In 2019, Respect the Water enters its sixth year as the RNLI’s national drowning prevention campaign, forming a major part of our work to half accidental coastal deaths by 2024. Around 150 people lose their lives at the British and Irish coasts each year.
Many of these deaths can be avoided if people are more aware of the dangers at the coast and know what to do should they find themselves in danger in the water.
In the last two years the campaign has focused on delivering a single survival skill – floating. So far eleven people have said the Respect the Water float advice helped save their life.
The campaign aims to continue to raise awareness of the dangers at the coast, advocate the float survival skill and offer instruction on how to do it. We also hope people will share this lifesaving advice with friends and family.
Ultimately, we want people to know the recommended immediate action to take should they find themselves in trouble in cold water:
Fight your basic instinct to thrash about or swim hard when in trouble in cold water; instead stay calm, FLOAT on your back to help control your breathing and keep your airway clear.
Coastal fatality figures for 2014–2018 are: 153, 180, 156, 109 and 128.
• It’s encouraging for us at the charity to see the number of coastal fatalities fall below average for the second year running.
• It’s notable that men make up the majority of the fatalities at the coast every year; last year 115 male lives were lost – brothers, sons, partners, mates.
• We can’t get complacent, we can all take a role in getting behind coastal safety education, investing in initiatives and sharing survival skills to help save lives from drowning.
• The increase in fatalities in 2018 (128) compared to 2017 (109) could, in part, be due to the hot summer and increasing coastal visitors and participation levels in water-sports in 2018.

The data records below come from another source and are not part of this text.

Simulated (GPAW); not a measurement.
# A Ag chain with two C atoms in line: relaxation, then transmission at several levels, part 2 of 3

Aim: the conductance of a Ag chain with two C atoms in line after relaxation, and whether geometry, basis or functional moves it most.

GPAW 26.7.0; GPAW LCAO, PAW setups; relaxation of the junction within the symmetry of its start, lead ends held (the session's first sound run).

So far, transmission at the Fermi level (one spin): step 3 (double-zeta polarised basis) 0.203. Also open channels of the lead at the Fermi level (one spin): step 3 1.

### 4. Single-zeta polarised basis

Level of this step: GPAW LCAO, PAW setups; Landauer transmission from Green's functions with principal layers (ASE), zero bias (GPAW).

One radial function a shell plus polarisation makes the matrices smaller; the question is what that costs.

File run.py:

• Over half (55%) of the those who died at the coast in 2018 ended up in the water unexpectedly
• One drowning is one too many.
Respect the Water 2019
The RNLI Respect the Water campaign is calling on the public to remember one simple skill to help them survive in cold water: Float to Live
• Around half of those that die at the coast each year do not intend to enter the water, many people slip, trip or fall while walking, running, climbing or angling.
• British and Irish waters are cold enough year-round to trigger cold water shock, which can cause
uncontrollable gasping and panic, leading to breathing in water and drowning.
• Instinct will tell you to swim hard and fight the water. Instead, stay calm and FLOAT, to regain control of your breathing and keep your airway clear – only then should you try to swim to safety or call for help.
• Sharing the Float message could help save more lives.
• Eleven people have said the Float to Live advice has helped to save their life.
How to float:
o Lean back, extend your arms and legs
o If you need to, gently move your arms and legs to help you float
o Float until you can control your breathing
o Only then call for help or swim to safety
• Clothes can help with buoyancy – during the first moments in water, air is trapped between the layers. Moving less helps the air stay trapped, helping you float.
• Floating is not always something people are confident they can do, but most people can float.
• Practice floating in a safe environment like a swimming pool.
• If you see someone else in trouble in water at the coast, call 999 or 112 and ask for the Coastguard. Don’t go in after them.
• The average UK sea temperature is 12C – any temperature below 15C can trigger cold water shock.
• Our floating advice is for people experiencing a life-threatening reaction to panic and thrash about when in trouble in cold water – it doesn’t replace other important water safety advice which can all be found at www.respectthewater.com
• When visiting the beach or when swimming at the coast, our advice is to always choose a lifeguarded beach and swim between the red and yellow flags.
• The RNLI is a charity that relies on public support to carry out its lifesaving work.